[Python-ideas] PEP 420: implicit namespace sub-package

Barry Warsaw barry at python.org
Tue Sep 11 20:33:00 EDT 2018


Gallian Colombeau wrote on 8/27/18 06:49:

> As I understand, for a package to allow being extended in this way, it 
> must be a namespace package and not contain a marker file. As a matter 
> of fact, no sub-package until the top level package can have a marker file:

No, that's not true.

> However, what is not discussed is "implicit namespace sub-package". In 

There really is no such thing.  Packages are either PEP 420 style 
namespace packages, or regular packages.  The latter contain __init__.py 
files.

The language reference goes into quite a bit of detail on the matter.

https://docs.python.org/3/reference/import.html#packages

> Python 3.6 (I guess since the first implementation), if you have this 
> layout:
> Lib/test/namespace_pkgs
>      project1
>          parent # Regular package
>              __init__.py
>              child # Namespace package
>                  one.py
> 
> you get "parent" as a regular package and "parent.child" as a namespace 
> package and it works (although now, every package data directory became 
> namespace packages and are importable, which may or may not be 
> desirable). The point is, does that add any value? 

Personally, I don't think so.  You can do it, but it's not the intended 
purpose, so you're on your own.

> I wasn't able to find 
> any discussion about this and, as far as I can see, there is actually no 
> use case for this as there is no possible way to contribute to the 
> "parent.child" namespace. Is that an intended behavior of PEP 420?

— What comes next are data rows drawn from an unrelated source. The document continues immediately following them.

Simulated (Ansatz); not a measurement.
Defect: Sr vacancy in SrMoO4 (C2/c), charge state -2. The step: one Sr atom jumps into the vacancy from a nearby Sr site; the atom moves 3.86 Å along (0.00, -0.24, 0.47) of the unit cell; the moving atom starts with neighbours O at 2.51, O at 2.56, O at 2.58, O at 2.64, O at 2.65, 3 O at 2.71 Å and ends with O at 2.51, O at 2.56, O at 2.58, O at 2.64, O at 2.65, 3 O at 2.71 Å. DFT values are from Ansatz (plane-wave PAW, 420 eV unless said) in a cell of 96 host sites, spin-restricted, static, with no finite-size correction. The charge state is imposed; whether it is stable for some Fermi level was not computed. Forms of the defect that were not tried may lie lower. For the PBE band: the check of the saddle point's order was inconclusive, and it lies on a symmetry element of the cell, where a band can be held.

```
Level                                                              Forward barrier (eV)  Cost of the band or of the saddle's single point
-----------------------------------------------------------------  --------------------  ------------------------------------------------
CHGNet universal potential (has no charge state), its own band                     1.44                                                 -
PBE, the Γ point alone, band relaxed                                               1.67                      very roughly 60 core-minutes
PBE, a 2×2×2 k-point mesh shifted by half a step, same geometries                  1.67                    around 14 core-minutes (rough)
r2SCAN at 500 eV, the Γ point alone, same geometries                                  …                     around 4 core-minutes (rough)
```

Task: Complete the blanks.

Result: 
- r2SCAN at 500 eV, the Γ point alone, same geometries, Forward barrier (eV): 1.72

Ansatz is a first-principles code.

There can be use cases for subpackage namespace packages, although they 
are definitely more rare than top-level namespace packages.  One 
possibility would be a plugin system, say for application 'foo', where 
they reserve a subpackage for separate-distribution plugins,  E.g. 
foo.plugins.ext where foo/plugins/ext has no __init__.py file.

> Wouldn't it be more appropriate to enforce a sub-package to be a regular 
> package if the parent package is a regular package?

As Brett says, it's probably way too late to change this.